Spokane City Council members get 44 percent raise
Spokane City Council members will get a nearly $14,000 pay increase beginning next year, a 44 percent raise, following a decision by the city’s Salary Review Commission last week.
The decision came after three months of research by the five-member commission, which included reviewing salaries of other elected municipal officials in the state, Spokane’s median household income and cost-of-living data. Council members also provided testimony to the commission.
Beginning Jan. 1, the six council members will be paid $45,100, a 44 percent increase over their current annual wage of $31,200. Council President Ben Stuckart will receive a much smaller increase, about $1,400. He will be paid $58,630 a year, or 30 percent more than council members. Currently, Stuckart earns $57,200.
Councilwoman Lori Kinnear, who recently was elected to the council but has worked in its offices for years, said the increase was “fair” considering the amount of work members do.
“It is a public service,” she said. “It’s not a 40-hour-a-week job. It’s 50, sometimes 60.”
Kinnear said the new wage would make public office more accessible to people who are not retired, independently wealthy or relying on a higher-earning spouse.
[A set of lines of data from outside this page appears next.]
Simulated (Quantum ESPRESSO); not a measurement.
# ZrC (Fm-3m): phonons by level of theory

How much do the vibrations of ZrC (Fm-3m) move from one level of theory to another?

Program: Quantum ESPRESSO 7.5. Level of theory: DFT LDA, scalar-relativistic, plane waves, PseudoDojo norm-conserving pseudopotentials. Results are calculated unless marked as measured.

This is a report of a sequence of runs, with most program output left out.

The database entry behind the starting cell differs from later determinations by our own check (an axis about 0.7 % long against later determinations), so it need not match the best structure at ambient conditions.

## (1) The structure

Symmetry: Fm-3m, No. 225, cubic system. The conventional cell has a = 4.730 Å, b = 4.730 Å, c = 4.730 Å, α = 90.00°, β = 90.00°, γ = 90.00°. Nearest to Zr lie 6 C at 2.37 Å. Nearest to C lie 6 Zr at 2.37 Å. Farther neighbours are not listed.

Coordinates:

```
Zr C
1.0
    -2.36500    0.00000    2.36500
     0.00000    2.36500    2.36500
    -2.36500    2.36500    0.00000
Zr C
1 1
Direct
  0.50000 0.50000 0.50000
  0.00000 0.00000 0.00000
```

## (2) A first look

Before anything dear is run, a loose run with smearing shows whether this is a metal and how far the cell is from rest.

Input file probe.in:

Councilman Breean Beggs agreed.
“I think it will increase the pool of people, especially people of color, and single people who are head of families,” Beggs said.
Mike Allen, who left the council at the end of last year, criticized the pay increase, saying it follows years of increasing the pay, the number of assistants and the amount of hours members work.
“From a fiscal conservative standpoint, it’s worrisome to me,” he said. “Good governance doesn’t come from more people coming up with more rules and laws.”
Allen said a discussion about increasing the pay in 2014 led him and former Councilman Steve Salvatori to suggest putting the question to voters as an advisory question. The council voted against them.
Before 2008, council members earned $18,000 a year and had no personal assistants. In 2008, their pay was increased to $30,000 and each was allowed to hire a part-time assistant. Since then the assistant positions have become full-time jobs.
The most conservative member of the council, Councilman Mike Fagan, said he was torn on the issue.
“I’m a smaller government, lower taxes kind of guy,” he said. “But yeah. We do do a lot. It definitely does take the pressure off.”
Fagan said the council’s budget has grown much faster than the mayor’s office budget, but in the end he “greatly appreciates” the work of the salary commission.
Councilwoman Karen Stratton said she never expected a pay increase but welcomed it considering the long hours she and other council members put in at City Hall, in neighborhood meetings and at other commission and committee meetings.
“When I ran for office, I knew what the salary was,” she said. “That said, it would be wrong to say I’m not pleased with the increase in compensation.”
Stratton, whose parents both served as elected officials, said she puts in 50 to 60 hours a week on average but has wanted to be in government since she was young.
“I would’ve done this in my 30s – it’s in my blood – but I had to wait until I could afford to do it,” she said.
The salary commission last raised council member pay in 2014, when it gave members a 4 percent increase in pay. Last year, the commission ruled to decrease Mayor David Condon’s annual pay by 6 percent, from $179,484 to $168,000.
The raises will go into effect unless a valid petition for a referendum with about 5,000 valid voter signatures is turned in to the city clerk’s office within 30 days of the commission’s decision. If that happened, the raises would require voter approval.